Kim Mulkey And LSU Women’s Basketball Have A New Friend And Fan In Rap Star Boosie

Recording artist Torence Ivy Hatch Jr., better known as Boosie and Lil' Boosie, poses with the LSU women's basketball team after their game on Sunday in the Pete Maravich Assembly Center. (LSU photo).

By ANDRE CHAMPAGNE, Tiger Rag Staff Reporter

The LSU women’s basketball team and coach Kim Mulkey welcomed a special visitor at their game Sunday in the Pete Maravich Assembly Center.

Superstar rapper Torence Hatch Jr., a Baton Rouge native who goes by Boosie Badazz and formerly Lil’ Boosie, watched the Tigers beat Alabama State, 109-41.

Boosie has known LSU senior guard Flau’jae Johnson for most of her life, and Johnson has said that he is basically her uncle, though they are not related.

Johnson said recently on former NFL player Shannon Sharpe’s podcast, “Club Shay Shay,” that Boosie often helped her as she grew up because her father Jason Johnson – a rapper and friend of Boosie’s who went by the name “Camouflauge” – was murdered on May 19, 2003, in Savannah, Georgia, when he was 21 before his daughter was born. Flau’jae Johnson was born on Nov. 3, 2003, in Savannah.

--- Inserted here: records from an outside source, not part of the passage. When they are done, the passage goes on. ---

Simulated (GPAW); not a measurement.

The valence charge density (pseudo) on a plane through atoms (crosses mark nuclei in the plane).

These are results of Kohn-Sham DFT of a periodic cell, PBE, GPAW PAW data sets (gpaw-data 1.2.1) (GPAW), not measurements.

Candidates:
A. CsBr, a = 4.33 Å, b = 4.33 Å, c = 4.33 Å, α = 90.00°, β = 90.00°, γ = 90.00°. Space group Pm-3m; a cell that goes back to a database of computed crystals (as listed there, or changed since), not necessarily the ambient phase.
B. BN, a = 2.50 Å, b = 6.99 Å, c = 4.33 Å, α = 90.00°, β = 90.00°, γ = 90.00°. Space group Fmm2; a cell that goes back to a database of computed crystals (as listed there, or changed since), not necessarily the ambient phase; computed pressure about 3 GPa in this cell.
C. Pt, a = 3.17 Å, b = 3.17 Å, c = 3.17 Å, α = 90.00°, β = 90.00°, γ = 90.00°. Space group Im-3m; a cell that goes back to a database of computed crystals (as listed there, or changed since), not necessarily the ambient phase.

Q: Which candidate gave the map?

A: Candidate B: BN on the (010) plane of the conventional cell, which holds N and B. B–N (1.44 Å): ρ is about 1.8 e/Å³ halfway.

“He showed me love and took care of me like I was his child, so he’ll always have my respect,” Johnson said on Sharpe’s podcast. “He came and looked after me. My mom never asked him for nothing, but if I needed it and my mom said, ‘I can’t do it,’ Boosie would come through. It was just crazy to me because I never had a father figure.”

After the game, LSU coach Kim Mulkey and players met Boosie for the first time.

LSU womens basketball coach Kim Mulkey meets Baton Rouge native and Rap superstar Boosie after the Tigers beat Alabama State on Sunday at the Pete Maravich Assembly Center LSU photo

“Well, they came and got me on the court and said, ‘Coach, Boosie would like to meet you,’” Mulkey said. “And he has a beautiful purple, almost like a velvet shirt. I said, ‘Well I like that shirt.'”

Mulkey then invited Boosie to the locker room.

“The kids don’t have their phones when I walk in the locker room,” Mulkey said. “Well, they were real brave today. They must have known I was going to let him come in the locker room. They were sprinting to get their phones, and they all had their phones. And he jumped on the big couch. They started singing one of his songs, and I just quietly came to see you guys. Yeah, that’s a memory. That’s a memory for all of them.”

And it may not be the last time Boosie goes to an LSU women’s game.

“I think he said, ‘I’m going to be back. Got to keep watching my niece,’” Mulkey said.